Primary election day would move about one month earlier, to the second Tuesday in August, under a bipartisan agreement reached Monday by a House-Senate conference committee. That's a salutary change in the state's election calendar that the full Legislature should accept, and Gov. Tim Pawlenty should sign into law.

A move to mid-August is a smaller change than the June primary sought by the Senate -- and by a few generations of state political reformers. This modest move likely won't dislodge state party conventions and their endorsements from their current position of exaggerated prominence. It might not even alter the convention dates, which now typically fall in early June.

But it will give election administrators a fighting chance to do a recount, should one be required after a primary, and still be able to conduct an election in November that meets the absentee ballot requirements of federal and state law. That law now requires that ballots be mailed overseas 30 days before the general election; Secretary of State Mark Ritchie said federal rules recommend a 45-day window, and are expected to be changed to require it.

The conference committee also stripped from the elections bill a move toward the full-blown early voting option that is now available to voters in more than 30 states. Instead, it established new absentee ballot processing rules that ought to reduce the number of incorrectly rejected absentee ballots -- the mistake that happened so often in 2008 that it has hung up the determination of a U.S. Senate race winner for more than six months.

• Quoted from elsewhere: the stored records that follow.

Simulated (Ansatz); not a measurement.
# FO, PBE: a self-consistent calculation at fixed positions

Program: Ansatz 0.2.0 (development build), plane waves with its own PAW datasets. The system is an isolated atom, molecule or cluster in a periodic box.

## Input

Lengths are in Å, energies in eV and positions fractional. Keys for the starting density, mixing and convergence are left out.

Many legislators are wedded to the notion that, as much as possible, elections should be simultaneous events for all citizens. While that's a noble principle, in practice it serves to reduce election participation. Minnesota typically leads the nation in general-election voter turnout -- but those bragging rights might be challenged some year soon by a state that lets voters come to the polls before the first Tuesday after the first Monday in November.